A typical prior-art metering pump is piston diaphragm operated and includes vertically-spaced inlet and outlet valve assemblies with a pump chamber therebetween. An actuating assembly is normally positioned laterally of the pump body and communicates with the pump chamber through a diagonally oriented passageway. The actuating assembly includes a solenoid-actuated piston or plunger which carries a diaphragm. When the solenoid is actuated, the piston moves the diaphragm to draw fluid in through the lower inlet valve and into the pump chamber and the diagonal passageway. Then, when the solenoid is disengaged, a return spring pushes the diaphragm downwardly to force fluid out of the diagonal passageway and the pump chamber, and out through the discharge valve located vertically above the inlet valve. The volume of the fluid to be pumped with each stroke of the plunger can be controlled by regulating the extent of the stroke of the plunger.
These types of pumps do not always provide repeated, accurate fluid discharge for at least two reasons. First, air pockets of an inconsistent and/or unpredictable size will tend to form around the diaphragm of these prior-art pumps. As such, due to the inconsistencies of the compressibility of the air, consistency or repeatability of the pumped fluid output is not readily obtainable.
The other major problem which results in inconsistencies of the fluid output of these prior-art pumps is the existence of the water hammer phenomena. That is, when the plunger strokes to allow the diaphragm to pull fluid in through the inlet, all of the fluid in the conduit between the inlet and the source of supply is set in motion. As a result, when the valves want to close at the end of a stroke, the momentum of the moving fluid will continue to push on the inlet valve to potentially expel an undesired and potentially unmeasurable amount of fluid through the outlet valve.
Thus, the need exists for a pump which can repeatedly meter the desired amount of fluid to be discharged therefrom.
It is thus an object of the present invention to provide a pump which delivers the same amount of fluid upon each actuation thereof.
It is another object of the present invention to provide a pump, as above, which minimizes any dead air space.
It is a further object of the present invention to provide a pump, as above, which significantly reduces the potential for a water hammer effect on the quantity of the pumped fluid.
These and other objects of the present invention, as well as the advantages thereof over existing prior-art pumps, which will become apparent from the description to follow, are accomplished by the improvements hereinafter described and claimed.

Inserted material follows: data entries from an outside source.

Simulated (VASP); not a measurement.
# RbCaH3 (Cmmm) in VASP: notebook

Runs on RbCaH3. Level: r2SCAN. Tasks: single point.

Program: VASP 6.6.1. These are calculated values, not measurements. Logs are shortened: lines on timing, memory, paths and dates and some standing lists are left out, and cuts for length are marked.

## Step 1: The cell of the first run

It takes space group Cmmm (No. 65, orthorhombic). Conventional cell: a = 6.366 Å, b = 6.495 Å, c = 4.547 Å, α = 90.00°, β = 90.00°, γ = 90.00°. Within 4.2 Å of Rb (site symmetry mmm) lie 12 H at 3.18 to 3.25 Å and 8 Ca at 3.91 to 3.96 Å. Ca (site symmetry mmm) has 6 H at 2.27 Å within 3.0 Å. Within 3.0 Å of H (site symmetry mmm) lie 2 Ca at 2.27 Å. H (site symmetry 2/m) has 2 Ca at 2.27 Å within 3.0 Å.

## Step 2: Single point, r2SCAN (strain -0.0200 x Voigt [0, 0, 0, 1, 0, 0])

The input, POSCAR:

In general, a pump made in accordance with one aspect of the present invention includes a pump body having a fluid inlet and a fluid outlet. A first valve is positioned in the fluid inlet, and a second valve is positioned in the fluid outlet. A connector having a bend is formed at the fluid inlet. When the pump is activated, fluid is drawn in around the bend, through the inlet and first valve, into the pump body, and fluid passes out through the second valve and the fluid outlet.
In accordance with another aspect of the present invention, the pump includes a chamber. A fluid inlet is positioned laterally to one side of the chamber, and a fluid outlet is positioned laterally to the other side of the chamber. The fluid inlet and outlet communicate with the chamber above the centerline of the fluid inlet and fluid outlet. When the pump is activated, fluid is received through the inlet, into the chamber, and fluid passes out through the outlet.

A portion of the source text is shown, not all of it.